Connections Required: Connect ground terminal of scope to cold-water pipe vi a the 100K resistor. Connect ac voltmeter across the resistor.

Procedure: Turn scope "on" and observe meter reading (if any).

Evaluation of Results: The meter should read virtually zero, when the power switch of the scope is "off" or "on." A substantial voltage reading indicates that there is excessive power-line voltage gaining access to the scope case.

7-10. To Check the Immunity of an Oscilloscope to External Fields

Equipment: Radio transmitter operating within the rated frequency range of the scope.

Connections Required: Short-circuit the scope's vertical-input terminals.

Procedure: Place the scope in the vicinity of the transmitter.

Operate the scope without any applied signal.

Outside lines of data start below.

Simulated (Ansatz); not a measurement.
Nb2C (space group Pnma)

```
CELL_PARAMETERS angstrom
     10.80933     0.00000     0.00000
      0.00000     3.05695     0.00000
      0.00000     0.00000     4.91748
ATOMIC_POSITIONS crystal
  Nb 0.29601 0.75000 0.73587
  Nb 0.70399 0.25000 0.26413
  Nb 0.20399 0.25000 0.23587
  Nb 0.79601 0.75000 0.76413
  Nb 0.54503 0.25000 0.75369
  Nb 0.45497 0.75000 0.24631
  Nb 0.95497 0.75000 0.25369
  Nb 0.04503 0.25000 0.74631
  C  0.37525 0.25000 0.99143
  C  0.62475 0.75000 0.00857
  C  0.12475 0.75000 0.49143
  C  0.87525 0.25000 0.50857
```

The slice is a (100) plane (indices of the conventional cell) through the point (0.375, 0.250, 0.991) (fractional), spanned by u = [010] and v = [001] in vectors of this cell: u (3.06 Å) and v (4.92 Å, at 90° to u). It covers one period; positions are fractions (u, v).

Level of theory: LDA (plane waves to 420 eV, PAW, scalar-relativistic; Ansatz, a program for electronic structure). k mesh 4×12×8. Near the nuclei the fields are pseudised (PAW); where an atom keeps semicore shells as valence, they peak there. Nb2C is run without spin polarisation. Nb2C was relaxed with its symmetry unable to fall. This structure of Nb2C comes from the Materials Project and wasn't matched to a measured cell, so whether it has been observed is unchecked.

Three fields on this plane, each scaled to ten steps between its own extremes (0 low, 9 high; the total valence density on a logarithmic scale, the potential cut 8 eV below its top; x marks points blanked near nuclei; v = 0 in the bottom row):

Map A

Evaluation of Results: If the scope is immune to external rf fields, no pattern will be displayed when the transmitter is operating. On the other hand, if the radiation field from the transmitter finds entry into the scope circuitry, the transmitter signal will be displayed on the screen. Note that the transmitter signal may gain entry via the power line, or because of incomplete shielding of the scope circuitry. It is sometimes helpful to ground the case of the scope to a cold-water pipe.

7-11. To Determine the Temperature Response of an Oscilloscope

Equipment: An am Signal generator.

Connections Required: Connect output from am generator to vertical-input channel of scope.

Procedure: Observe pattern display when room temperature is chilly; then, turn on room heater and raise the ambient temperature to 90 degrees

Observe pattern change (if any) as room temperature rises.

Evaluation of Results: A well-designed oscilloscope is virtually immune to room-temperature change. However, an economy type scope may show substantial change in gain and/or stability with variation in room temperature. To eliminate possible changes in output from the signal generator when the room temperature changes, the generator may be located in another room.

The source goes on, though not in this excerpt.